“When I was 19,” Jonathan Richman sang to the crowd at the Bowery Ballroom, “I was over-intellectual … I was such a little brat.” Then he grinned his goofy, mournful grin, reeled back from the microphone and launched into another acoustic 1-4-5 guitar solo, for “Nineteen in Naples.”
Now 48, Mr. Richman has a Dorian Gray-like stage persona-boyish, ebullient, passionate. (He did sport a rumpled suit with his T-shirt, instead of his trademark jeans; maybe they were in the wash). Accompanied by drummer Tommy Larkins (who stood behind a tom-tom, snare and cymbals-it would be a stretch to call it a drum kit), Mr. Richman gyrated spiritedly, like an earnest teenager trying out for a funky cheerleading squad.

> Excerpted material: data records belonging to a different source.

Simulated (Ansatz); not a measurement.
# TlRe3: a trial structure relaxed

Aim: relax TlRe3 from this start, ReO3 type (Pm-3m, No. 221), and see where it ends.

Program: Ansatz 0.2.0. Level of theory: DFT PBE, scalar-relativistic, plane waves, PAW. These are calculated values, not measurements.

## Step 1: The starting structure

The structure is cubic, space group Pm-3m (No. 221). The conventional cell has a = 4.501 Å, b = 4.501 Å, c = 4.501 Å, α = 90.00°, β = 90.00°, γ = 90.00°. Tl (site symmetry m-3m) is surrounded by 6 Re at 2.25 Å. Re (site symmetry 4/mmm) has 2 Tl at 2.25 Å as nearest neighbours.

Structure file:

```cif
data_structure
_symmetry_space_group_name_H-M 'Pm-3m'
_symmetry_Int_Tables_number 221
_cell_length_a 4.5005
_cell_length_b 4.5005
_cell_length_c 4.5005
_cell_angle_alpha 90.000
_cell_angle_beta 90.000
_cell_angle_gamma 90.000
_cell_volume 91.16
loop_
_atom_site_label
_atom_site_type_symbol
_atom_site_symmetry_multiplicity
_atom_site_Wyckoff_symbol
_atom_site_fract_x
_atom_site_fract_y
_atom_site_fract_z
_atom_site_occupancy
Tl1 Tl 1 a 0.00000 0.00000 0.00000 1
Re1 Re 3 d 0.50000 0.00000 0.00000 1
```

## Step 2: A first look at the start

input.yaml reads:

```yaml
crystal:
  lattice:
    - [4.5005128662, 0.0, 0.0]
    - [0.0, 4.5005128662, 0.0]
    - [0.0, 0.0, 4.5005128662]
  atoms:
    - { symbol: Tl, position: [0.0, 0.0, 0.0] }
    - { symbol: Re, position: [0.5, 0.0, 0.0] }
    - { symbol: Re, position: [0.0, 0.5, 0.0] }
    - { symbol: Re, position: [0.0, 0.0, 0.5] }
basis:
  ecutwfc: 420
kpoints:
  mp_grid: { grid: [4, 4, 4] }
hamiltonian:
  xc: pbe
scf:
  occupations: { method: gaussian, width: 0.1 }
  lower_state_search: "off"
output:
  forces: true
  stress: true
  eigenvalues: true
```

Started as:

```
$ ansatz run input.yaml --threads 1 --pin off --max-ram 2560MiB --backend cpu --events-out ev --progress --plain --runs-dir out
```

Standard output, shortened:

When the crowd clapped along, he encouraged them: “If you’re not going to dance, at least clap. It warms up the atmosphere.”
According to conventional wisdom, Mr. Richman threw away a promising punk career-having recorded the classic “Modern Lovers” album at age 21, in 1972-and withdrew into a strange childlike world, trading in searing garage-rock about obsessions and psychoses to mindless piffle about the Ice Cream Man.
But in fact, Mr. Richman had precociously perceived that, in the long run, it was punk music that would seem like greasy kid stuff, and that his homespun homilies would prove more enduring. (He stated as much on a monologue delivered on the 1991 live album “Having a Party With Jonathan Richman,” disparaging his earlier snottiness.)
Of course, he still admires the Velvet Underground; in his musical paean to them, performed on March 4, he commends their “sound as stark as black-and-white stripes.” And for every tossed-off ditty extolling parties or the corner store, Mr. Richman is still capable of going deep and dark. Performing songs like “Affection” and “Let Her Go Into the Darkness,” he tossed off perceptive, mature philosophy disguised by deceptively singsongy riffs.
After years of rejecting his roots, Mr. Richman now dips into his punk catalogue in his live act. (On March 4, he played “Girlfriend.”) The songs seem neither like artifacts nor towering achievements that dwarf his later work, just part of the same heartfelt oeuvre
Mr. Richman doesn’t grant many interviews or get personal on stage, but fans know his marriage broke up several years ago, and that jolt seems to have reinvigorated his songwriting. He’s penning lyrics from present-day uncertainty; his last album was called I’m So Confused . And “You Must Ask the Heart,” whose conceit is that it’s being sung by the listener’s brain, counsels: “Don’t ask me about love, ’cause I’m just the wrong guy. I don’t know how love happens, and I don’t know why.”
New numbers introduced on March 4 included “Couples Must Argue,” “My Heart Needed Repair When I Met Her,” and “I’m Not Obsessed With Her” (“It’s strange, if you know me,” he sang. “Is something wrong?”). On the lighter side, he also uncorked a brilliant two-minute rocking summation of the attitude of his hometown, Boston: “It’s great/ it’s cold/ it’s hostile/ you asshole!”
Sometimes Mr. Richman’s songs backtrack from their initial promise; instead of following a great idea through to its conclusion, he’ll just repeat verses, or sing them again in Spanish. But-as with “Couples Must Argue”-the ideas are so great, you cut him some slack.
There was a bootlegger taping show, which seemed odd. Jonathan’s appeal is so much about being in his presence, watching him. Despite noble attempts to bring him to a wider audience-by Conan O’Brien, the Farrelly brothers, even Mr. Richman himself, who has re-recorded neglected classics from deleted albums-he remains too quirky for mass consumption.
Like those of the Grateful Dead or Bruce Springsteen, his infrequent records don’t do him justice; he needs to be seen to be believed in.